GEOFF MULVIHILL | Associated Press

The rules of elections are always changing.

In the states and the District of Columbia, lawmakers last year considered more than 2,900 bills dealing with elections and voting, and enacted more than 350, according to a tally by the National Conference of State Legislatures.

The changes include deadlines for registration, pay for election workers and many other details. But the overarching story is that there are simultaneous pushes across the country to make it easier or harder to register and vote.

A look at some of the common issues playing out in the states:


Thirty-four states require voters to show identification at polling places; several others require IDs of voters the first time they vote. A North Carolina voter ID law is on hold pending the outcome of a lawsuit.

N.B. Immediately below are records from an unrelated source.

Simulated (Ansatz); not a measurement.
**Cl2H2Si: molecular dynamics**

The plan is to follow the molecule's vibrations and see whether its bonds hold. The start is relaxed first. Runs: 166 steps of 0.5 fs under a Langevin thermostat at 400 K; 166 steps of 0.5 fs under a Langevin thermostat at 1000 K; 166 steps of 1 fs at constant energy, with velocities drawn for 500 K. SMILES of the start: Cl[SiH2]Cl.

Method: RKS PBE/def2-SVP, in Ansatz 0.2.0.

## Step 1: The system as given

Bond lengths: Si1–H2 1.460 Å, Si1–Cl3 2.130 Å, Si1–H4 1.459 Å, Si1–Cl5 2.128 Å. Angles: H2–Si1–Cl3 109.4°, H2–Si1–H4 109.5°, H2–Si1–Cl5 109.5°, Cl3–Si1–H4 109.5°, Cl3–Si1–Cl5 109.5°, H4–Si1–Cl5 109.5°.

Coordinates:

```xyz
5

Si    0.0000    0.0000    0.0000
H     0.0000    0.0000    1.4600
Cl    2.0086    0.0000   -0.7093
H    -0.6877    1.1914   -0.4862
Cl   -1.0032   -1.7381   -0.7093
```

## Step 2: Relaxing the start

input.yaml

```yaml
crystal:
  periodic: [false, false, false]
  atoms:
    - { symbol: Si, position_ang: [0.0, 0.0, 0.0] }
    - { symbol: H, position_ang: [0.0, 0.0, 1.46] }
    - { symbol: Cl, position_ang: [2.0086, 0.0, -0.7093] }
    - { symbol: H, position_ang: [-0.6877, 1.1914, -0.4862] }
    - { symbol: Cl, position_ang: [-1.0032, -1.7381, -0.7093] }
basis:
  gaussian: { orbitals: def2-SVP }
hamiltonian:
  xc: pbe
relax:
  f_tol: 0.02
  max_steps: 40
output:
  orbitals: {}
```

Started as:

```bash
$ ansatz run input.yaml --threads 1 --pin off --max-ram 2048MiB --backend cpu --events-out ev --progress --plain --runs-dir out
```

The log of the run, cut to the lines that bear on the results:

To voters with driver's licenses, the requirements typically are not a big deal. For others — disproportionately the young, old, disabled, poor and minority — gathering the documents for a valid ID can be a barrier to voting. To get a valid government-issued ID, a person may need to go through the process of getting a reissued birth certificate or Social Security card, which can take months.

Voter ID laws have become more common and more restrictive since a 2013 U.S. Supreme Court ruling that overturned a key piece of the Voting Rights Act of 1965. Nine states that had a history of racial discrimination no longer have to submit voting changes to the federal government for review before they become law. All nine of those states now ask voters to show some form of ID at polling places. Some of the ID laws were adopted before the 2013 ruling but had been blocked from taking effect.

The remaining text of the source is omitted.